It is not a typo, it's my experience at work wainting hours to download the immense repository and waiting endlessly for branch changes. I didn't want to do any frenetic branch changing, I just wanted to create a patch against master ... and it proved to require a ridiculously high amount of diskspace and time, despite the project sources not being nearly that big, because you are forced to download 1 bizilion wierd branches.
Also you cannot get 2 branches at the same time. If you want, then you need to download yet again all the 1 biziliion branches into a new directory.
I must comment on this one. You must be doing something seriously wrong Felipe.
Apparently you are not switching a local branch but you are fetching from a remote server, which is also fast with git because it moves only compressed diffs.
Or, do you use git-svn link to fetch from SVN server, but you configured it wrong?
In my experience the only real slow operation with git was the initial cloning of Lazarus SVN repository using git-svn link.
I have documented it here:
http://wiki.lazarus.freepascal.org/Lazarus_git-svnBut, I don't see a reason to have another religious war between these tools (I hope Graeme doesn't notice this thread ...

.
Instead I would suggest to improve the Lazarus git mirror so it includes all branches and has "master" branch following SVN trunk (now Graeme's mirror has "upstream" branch for that).

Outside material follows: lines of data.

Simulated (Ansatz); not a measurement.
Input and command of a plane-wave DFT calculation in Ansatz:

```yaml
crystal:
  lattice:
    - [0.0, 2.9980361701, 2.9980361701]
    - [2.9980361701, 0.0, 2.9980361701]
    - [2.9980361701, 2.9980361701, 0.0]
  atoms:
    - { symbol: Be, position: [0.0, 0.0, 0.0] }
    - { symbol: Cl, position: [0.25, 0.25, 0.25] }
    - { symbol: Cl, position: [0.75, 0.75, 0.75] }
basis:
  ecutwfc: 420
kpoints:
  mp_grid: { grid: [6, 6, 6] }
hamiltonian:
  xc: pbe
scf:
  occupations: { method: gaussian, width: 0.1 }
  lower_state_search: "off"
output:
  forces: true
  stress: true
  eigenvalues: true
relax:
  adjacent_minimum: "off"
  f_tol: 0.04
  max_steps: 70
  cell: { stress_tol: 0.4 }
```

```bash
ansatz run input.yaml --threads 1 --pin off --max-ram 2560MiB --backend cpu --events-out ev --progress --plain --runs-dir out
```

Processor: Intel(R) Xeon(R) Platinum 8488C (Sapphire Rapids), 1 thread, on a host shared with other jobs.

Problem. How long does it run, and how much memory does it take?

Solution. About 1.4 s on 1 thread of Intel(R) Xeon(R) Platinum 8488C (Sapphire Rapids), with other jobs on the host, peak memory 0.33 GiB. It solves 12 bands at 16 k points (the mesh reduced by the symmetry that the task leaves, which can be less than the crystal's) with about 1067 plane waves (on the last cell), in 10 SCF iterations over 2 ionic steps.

I can contact Graeme for that. Does someone else have a server available for this purpose in case Graeme is busy and can't change it? I personally don't have.
Then I would suggest working in a distributed manner with the people who want it. That is the way git was designed to work.
Git could really help in 2 things:
1. Manage local branches for people who want to experiment with code, and do it for more than 1 feature.
This must be possible with SVN, too, but I honestly don't know how. Git surely makes it easier.
2. Use git directly to work with those people, instead of working through patches.
SVN repo remains the master so there must be developer with commit rights involved (like me).
This would eliminate useless work fighting with diff formats etc., but also would be an experiment of how the model works.
Linus Tornvalds explained the model in Google talks at 2007.
I will not put the link here because he also badly criticized SVN and this is a politically sensitive topic here.
For those who look at it, please ignore the SVN attack part.